Steve Kerr knew this season would be different, how could he not?
Still, even the Warriors head coach couldn't have predicted how drastically different his sixth season in the Bay would be.
Kevin Durant left to become a Net. Klay Thompson likely will miss the entire season rehabbing his torn ACL. Then, Steph Curry broke his left hand and will be re-evaluated in February and D'Angelo Russell missed nine of the first 21 games with a thumb sprain, leaving Kerr to lead a group of rookies, role players and reclamation projects through the NBA season.
Dynasties aren't built to last. Kerr, a six-time NBA champion as a player and coach, knows that. He knows how fleeting championship runs can be. The Warriors have gone from dreaded bully thirsting for June champagne to champion laying on the canvas as a 12-month recharge washes over them.
"No," Kerr laughed when NBC Sports Chicago's K.C. Johnson asked if he thought anyone savored last season's run when he told them too. "It's human nature to think we're going to win it again and we're going to keep going forever. Life changes quickly.
"I talked not only to the media and our fans but to our team. Last year there were several times when I said, ‘This is going to be our best chance to win a championship.' We've got an incredible opportunity that may never come up again. That's something that's important for everybody to realize---fans, management, players. It is lightning in a bottle. You can do everything perfectly and you still may not get to where you think you might be."
The Warriors will be back. That's the plan at least. This season serves as a reboot point. A mere pitstop in a dynasty that has been paused not concluded.
But plans, even those best laid, rarely go as drawn up. Kerr knows that. That's why he implored everyone from Curry to those sitting in the nosebleeds at Oracle Arena to enjoy one of the most impressive runs in NBA history.
You never know when things will come back, and things surely will never be the way they were when Curry and Warriors were pulverizing teams into oblivion en route to five-straight NBA Finals appearances.
That ride, as Kerr predicted, came to an end.
A new one has begun.
The Warriors sit at 4-19. Rookies Eric Paschall and Ky Bowman have played well, as has veteran swingman Glenn Robinson III. But it's unlikely to amount to many wins this season. It's instead about teaching, about growth for next season when a fully loaded Warriors team will enact its vengeance on an NBA that is taking pleasure in pummelling the wounded champions.

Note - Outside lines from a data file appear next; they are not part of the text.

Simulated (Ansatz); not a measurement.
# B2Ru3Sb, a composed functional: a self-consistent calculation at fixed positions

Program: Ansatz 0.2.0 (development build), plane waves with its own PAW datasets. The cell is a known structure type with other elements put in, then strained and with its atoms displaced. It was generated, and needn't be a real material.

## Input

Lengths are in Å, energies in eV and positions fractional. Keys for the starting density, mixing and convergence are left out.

That will be a sweet moment for Kerr and the Warriors, should it come.
Pleasure, in sports and in life is, fleeting. Titles come. Confetti falls. Elation hits. Then, it's on to next year, and one day, before you've blinked, things are different. The run is over and a new course has been charted.
That course is expected to get the Warriors back to the top soon. If it does, expect everyone to heed Kerr's advice and enjoy the ride.